KUALA LUMPUR (Nikkei Markets) - Petronas Chemicals Group, the petrochemical arm of Malaysia's national oil and gas firm Petroliam Nasional, or Petronas, cautioned that product prices will remain uncertain this year despite recent gains amid soft global demand.
Petrochemical prices in 2017 are expected to be volatile, Chairman Md Arif Mahmood told reporters after Petronas Chemicals' annual shareholders' meeting. Demand, meanwhile, is expected to stay moderate this year, Chief Executive Sazali Hamzah said at the same news conference.

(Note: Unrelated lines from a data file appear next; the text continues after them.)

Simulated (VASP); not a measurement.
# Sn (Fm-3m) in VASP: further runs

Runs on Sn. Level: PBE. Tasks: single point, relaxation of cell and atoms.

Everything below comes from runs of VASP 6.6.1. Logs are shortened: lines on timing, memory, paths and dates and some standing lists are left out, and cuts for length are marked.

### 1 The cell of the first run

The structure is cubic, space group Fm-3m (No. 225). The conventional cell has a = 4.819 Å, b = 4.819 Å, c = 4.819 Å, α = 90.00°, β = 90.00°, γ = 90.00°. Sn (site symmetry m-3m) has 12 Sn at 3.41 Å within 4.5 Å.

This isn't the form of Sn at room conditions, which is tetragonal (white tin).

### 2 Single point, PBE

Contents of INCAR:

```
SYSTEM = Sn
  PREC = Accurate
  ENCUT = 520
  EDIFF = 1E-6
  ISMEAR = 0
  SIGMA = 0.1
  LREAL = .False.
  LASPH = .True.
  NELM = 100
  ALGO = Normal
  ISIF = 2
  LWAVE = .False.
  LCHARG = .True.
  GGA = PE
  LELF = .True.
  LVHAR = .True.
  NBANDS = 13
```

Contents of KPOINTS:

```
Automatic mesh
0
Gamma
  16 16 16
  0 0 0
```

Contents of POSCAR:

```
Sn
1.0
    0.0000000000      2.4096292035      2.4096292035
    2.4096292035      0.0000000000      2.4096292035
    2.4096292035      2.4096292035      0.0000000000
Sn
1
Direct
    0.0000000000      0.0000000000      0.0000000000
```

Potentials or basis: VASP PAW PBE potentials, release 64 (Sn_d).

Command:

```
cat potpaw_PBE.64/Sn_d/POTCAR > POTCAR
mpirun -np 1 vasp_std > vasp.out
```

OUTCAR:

"Asian petrochemical players continue to face pressure from the supply glut with additional capacity coming on stream" despite a slight recovery in product prices in the first quarter, Sazali said. "Crude oil have yet to settle at a comfortable level, leading to potentially higher uncertainty in petrochemical prices."
Petronas Chemicals plans to spend most of its 4 billion ringgit ($918.80 million) budget this year on growth-driving projects such as Integrated Aroma Ingredients Complex and the Highly-Reactive Polyisobutene plant. That allows the company to focus on production of specialty chemicals that typically command higher margins than basic chemicals.
Earlier this month, Petronas Chemicals has approved the final investment decision for a $442 million plant producing isononanol in the southern state of Johor. The margin on specialty chemicals is about double that of basic chemicals, Sazali said.
The company had previously estimated that capital spending may rise by up to 25% in the next two years to help raise annual production capacity of basic chemicals to 16 million tons by 2020 from 10.8 million tons a year currently.
This year, the utilization rate for its plants is expected to fall to between 80% and 90% compared to 96% last year mainly due to scheduled shutdowns, Sazali said.
Petronas Chemicals had earlier cautioned that the utilization rate at its plants could fall this year due to mandatory maintenance shutdowns. The so-called statutory turnaround activity typically involves shutting down some of its refineries' operations for maintenance or upgrades.
"If oil prices stay at $50 to $55 a barrel, the stability would support petrochemical prices with potential to rise higher than they were last year given oil averaged $43 a barrel last year," said AmInvestment Bank Analyst Alex Goh. "If crude oil prices come off, this outlook could change."
Oil prices have averaged about $54 a barrel so far this year. Brent, the global benchmark in crude oil prices, fell to $51.87 a barrel on Wednesday.
Net profit rose 5.4% in 2016 to 2.93 billion ringgit from 2.78 billion ringgit a year earlier, in-part boosted by stronger U.S. dollar. Revenue for the period climbed 2.4% to 13.86 billion ringgit from 13.54 billion ringgit in 2015.
Shares of Petronas Chemicals fell 1.9% to 7.40 ringgit on Wednesday while the benchmark FTSE Bursa Malaysia KLCI was up 0.2%.